Computer Lib/Dream Machines

By Ted Nelson (1974, 1987)

The famous Altair cover of Popular Electronics announced personal computers to the American public; and thousands of orders poured into the would-have-been-bankrupt firm in Albuquerque, people drove all night to buy their kits, and a new dream exploded into American consciousness.

It’s impossible to recapture the feeling of that earlier time, the personal excitement and joy many of us felt.

On the subject of recapturing that feeling, see: “Surviving Disillusionment” (Slava Akhmechet).

My Notes

Dream Machines was an advertisement for my own services as a software designer, with free samples. And it was an invitation for smart and idealistic souls to join me in a great and brave undertaking, project Xanadu.

… Engelbart tied a pencil to a brick. Then he actually made someone write with it. The result, which was of course dreadful, Engelbart solemnly put into a published report. Not yet being able to demonstrate the augmentation of intellect, since he had as yet no system to show off, he had masterfully demonstrated the disaugmentation of intellect: what happens if you make man’s tools for working out his thoughts worse instead of better.
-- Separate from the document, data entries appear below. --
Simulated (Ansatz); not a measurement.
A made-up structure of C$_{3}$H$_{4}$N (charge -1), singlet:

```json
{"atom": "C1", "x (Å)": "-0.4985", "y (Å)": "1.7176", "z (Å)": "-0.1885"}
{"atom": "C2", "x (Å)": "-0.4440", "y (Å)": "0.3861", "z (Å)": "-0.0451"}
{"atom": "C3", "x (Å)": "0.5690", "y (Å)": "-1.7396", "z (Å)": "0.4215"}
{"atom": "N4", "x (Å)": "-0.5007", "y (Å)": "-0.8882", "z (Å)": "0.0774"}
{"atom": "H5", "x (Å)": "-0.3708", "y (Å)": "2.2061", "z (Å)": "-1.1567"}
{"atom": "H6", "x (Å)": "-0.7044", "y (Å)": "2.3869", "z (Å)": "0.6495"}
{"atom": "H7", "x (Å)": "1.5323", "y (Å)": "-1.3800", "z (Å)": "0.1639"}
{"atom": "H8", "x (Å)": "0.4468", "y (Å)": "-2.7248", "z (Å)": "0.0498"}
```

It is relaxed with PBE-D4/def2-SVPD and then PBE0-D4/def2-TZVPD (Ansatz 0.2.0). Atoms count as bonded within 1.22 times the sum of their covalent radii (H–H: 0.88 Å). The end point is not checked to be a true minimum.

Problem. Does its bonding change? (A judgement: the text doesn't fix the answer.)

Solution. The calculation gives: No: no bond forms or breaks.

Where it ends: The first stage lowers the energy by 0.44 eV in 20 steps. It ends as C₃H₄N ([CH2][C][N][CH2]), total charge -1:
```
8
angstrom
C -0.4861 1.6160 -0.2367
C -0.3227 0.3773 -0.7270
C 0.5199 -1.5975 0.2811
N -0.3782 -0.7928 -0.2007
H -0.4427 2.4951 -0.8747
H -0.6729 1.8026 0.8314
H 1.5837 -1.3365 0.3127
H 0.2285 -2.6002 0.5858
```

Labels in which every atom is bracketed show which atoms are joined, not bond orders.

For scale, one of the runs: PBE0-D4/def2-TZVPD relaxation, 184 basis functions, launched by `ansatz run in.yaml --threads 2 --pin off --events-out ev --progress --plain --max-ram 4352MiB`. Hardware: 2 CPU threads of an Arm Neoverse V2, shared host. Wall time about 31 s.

“Featuritis” is what happens when programmers keep adding features (instead of letting them be ramifications of deeper principles).

We must design for the success of people who are tense, flustered, tired, easily confused, impatient, and quick to anger. We must design for the success of people who are not technically clever.

Seldom has an event in a new field had as much power and influence as what dour Ivan Sutherland did as a young man in the period 1960-64.